In 2013, floods cost upwards of $940 million in damage in Ontario and in the first nine months of last year, the Insurance Bureau of Canada estimated that extreme weather had caused about a billion in damage.

In Canada, temperatures are projected to increase at more than twice the global rate with warming of 6.5°C possible by the end of the century. The number of days above 30 Celsius in Toronto could almost double by 2050 and 240 people a year are expected to die due to heat-related illness. The global impacts threaten clean air, safe drinking water, sufficient food and secure shelter.

As Greta Thunberg, student strike activist said in her speech at Davos in January, “I want you to act as if our house is on fire. Because it is.” We need to decrease emissions now.

Accountability

In Canada, the oil and gas industry is our biggest emitter and the tar sands contribute the most to that pollution. The continued planned high output from this sector places an unfair burden for reducing emissions on other Canadian sectors and short circuits our efforts to keep global temperatures from escalating.

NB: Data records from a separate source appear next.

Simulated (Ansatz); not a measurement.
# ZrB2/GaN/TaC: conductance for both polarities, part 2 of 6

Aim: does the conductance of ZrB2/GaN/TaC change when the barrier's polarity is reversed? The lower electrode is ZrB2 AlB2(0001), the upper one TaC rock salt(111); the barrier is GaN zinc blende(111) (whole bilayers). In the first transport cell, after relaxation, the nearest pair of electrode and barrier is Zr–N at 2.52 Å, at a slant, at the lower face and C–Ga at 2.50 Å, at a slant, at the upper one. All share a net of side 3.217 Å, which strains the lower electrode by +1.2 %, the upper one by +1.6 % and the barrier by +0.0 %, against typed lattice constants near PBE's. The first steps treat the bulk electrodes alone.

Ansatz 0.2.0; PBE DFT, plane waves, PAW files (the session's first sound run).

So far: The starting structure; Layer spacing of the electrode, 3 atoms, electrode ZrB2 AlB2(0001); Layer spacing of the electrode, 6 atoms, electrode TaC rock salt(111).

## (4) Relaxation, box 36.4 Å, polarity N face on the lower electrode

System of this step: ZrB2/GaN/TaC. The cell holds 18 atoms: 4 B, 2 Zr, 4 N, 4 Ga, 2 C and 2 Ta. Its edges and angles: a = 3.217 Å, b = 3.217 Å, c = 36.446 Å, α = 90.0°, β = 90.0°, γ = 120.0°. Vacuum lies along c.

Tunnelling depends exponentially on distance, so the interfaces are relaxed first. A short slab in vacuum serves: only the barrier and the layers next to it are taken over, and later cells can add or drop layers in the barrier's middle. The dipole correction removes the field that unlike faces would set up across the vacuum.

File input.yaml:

The idea, for the TMX, is to sell Canada’s bitumen - a cheaper, harder to refine and dirtier oil than conventional crude - to other countries. This plan has a few repercussions.  For example, Canada is currently not held responsible for the emissions caused when our oil is bought and burned offshore - 80% of the emissions! Producing and selling our tar sands oil will most certainly prolong the global clean energy transition and make meeting our international commitments unlikely. In effect, Canada plans to continue to profit from the extractive economy, while the most vulnerable experience a disproportionate amount of the consequences.

Studies like the “Sky’s Limit” reports done by Oil Change International show that we can no longer expand fossil fuel infrastructure. Studies that reveal emissions from Canadian tar sands are up to 64% higher than reported and methane/CO2 from thawing permafrost up to two times higher than expected, show the situation is ever more critical.

As of now, 2019, there is no carbon budget left to exploit. We must get to net-zero emissions and also throw our weight behind carbon drawdown methods.

Honesty

Recently, the Guardian decided that accuracy requires the use of the phrases “climate emergency, crisis or breakdown” instead of “climate change.” The CBC decided, in contrast, that the use of the words crisis and emergency must be approached with caution, because they, in Paul Hambleton, the CBC's director of journalistic standards words, have “a whiff of advocacy to them” and  “sort of imply, you know, something more serious, where climate change and global warming are more neutral terms." (from "Is climate change actually a 'climate crisis'? Some think so" by Brian Labby, Jun 10th, 2019, cbc.ca)

There is a real need for honest conversations now, with each other, in our communities, at our workplaces, publicly, in the media, in government - ones where we admit the need to rapidly stop using Fossil Fuels, that it is an emergency, that our notion of wealth and growth must change.

If we are honest, a healthier and more hopeful future is possible. But, the longer misinformation gets a platform, the whole truth isn't faced, or the very industry that is most damaging to the public good is subsidized and supported, that better future becomes less and less likely.

A case in point, the senate just recently made changes to Bill-69, a proposed update to our environmental assessment process. In some cases, the amendments quote the oil industry lobbyists verbatim. These industry lobbyists have vast resources, and met with senators 224 times about Bill C-69, representing 80% of the lobbying.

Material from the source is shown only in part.